If I am writing a Perl module test, and for example I want to test that an output file is exactly what is expected, if I use an external command like diff, the test might fail on some operating systems which don't provide the diff command. What would be a simple way to do something like diff on files, which doesn't rely on external commands? I understand that there are modules on CPAN which can do file diffs, but I would rather not complicate the build process unless necessary.

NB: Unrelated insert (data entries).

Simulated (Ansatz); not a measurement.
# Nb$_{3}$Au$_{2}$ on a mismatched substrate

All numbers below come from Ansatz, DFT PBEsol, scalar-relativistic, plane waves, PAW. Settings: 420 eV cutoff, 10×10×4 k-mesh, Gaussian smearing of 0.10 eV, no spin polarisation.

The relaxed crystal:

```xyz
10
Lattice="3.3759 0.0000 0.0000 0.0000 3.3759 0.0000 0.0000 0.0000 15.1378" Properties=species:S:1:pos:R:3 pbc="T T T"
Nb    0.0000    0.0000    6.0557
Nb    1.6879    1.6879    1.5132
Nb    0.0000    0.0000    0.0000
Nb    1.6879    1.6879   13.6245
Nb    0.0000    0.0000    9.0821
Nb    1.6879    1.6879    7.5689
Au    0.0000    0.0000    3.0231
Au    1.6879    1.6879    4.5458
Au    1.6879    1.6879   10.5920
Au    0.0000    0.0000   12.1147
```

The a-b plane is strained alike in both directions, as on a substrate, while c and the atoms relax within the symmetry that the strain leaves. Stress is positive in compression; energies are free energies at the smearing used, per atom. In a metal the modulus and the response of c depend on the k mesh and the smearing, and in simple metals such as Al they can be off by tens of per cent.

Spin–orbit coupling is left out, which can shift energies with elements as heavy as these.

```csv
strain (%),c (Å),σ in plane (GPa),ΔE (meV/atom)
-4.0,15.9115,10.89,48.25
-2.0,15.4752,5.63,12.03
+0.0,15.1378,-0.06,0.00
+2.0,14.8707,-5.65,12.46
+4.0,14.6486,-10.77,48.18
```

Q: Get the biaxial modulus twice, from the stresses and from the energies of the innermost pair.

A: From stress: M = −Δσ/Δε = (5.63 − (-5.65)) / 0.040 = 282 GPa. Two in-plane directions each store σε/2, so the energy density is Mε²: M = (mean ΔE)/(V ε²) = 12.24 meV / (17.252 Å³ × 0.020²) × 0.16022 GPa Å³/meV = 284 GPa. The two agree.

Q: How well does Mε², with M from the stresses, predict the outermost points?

File::Compare, in core since 5.004.
When testing and looking for differences in files or strings I always use Test::Differences that uses Text::Diff. I know that you probably know that and you would like a non module solution, but looking for differences has many corner cases so is not trivial. Also I write this answer more for googlers (just in case you already know these modules).
I like the table output of this module. It is very convenient when the differences are a small number.
Why not just read and compare the two files in perl? Something like...
sub readfile
{
local ($/) = undef;
open READFILE, "<", $_[0]
or die "Can't read '$_[0]': $!";
my $contents = <READFILE>;
close READFILE or die "Can't close '$_[0]': $!";
return $contents;
}
$expected = readfile("expected_results");
$actual = readfile("actual_results");
if ($expected != $actual) {
die "Got wrong results!";
}
(If you're concerned about multiple OS portability, you may also need to do something about line endings, either in your test program or here, because some OSs use CRLF instead of LF to separate lines in text files. If you want to handle it here, a regular expression replace will do the trick.)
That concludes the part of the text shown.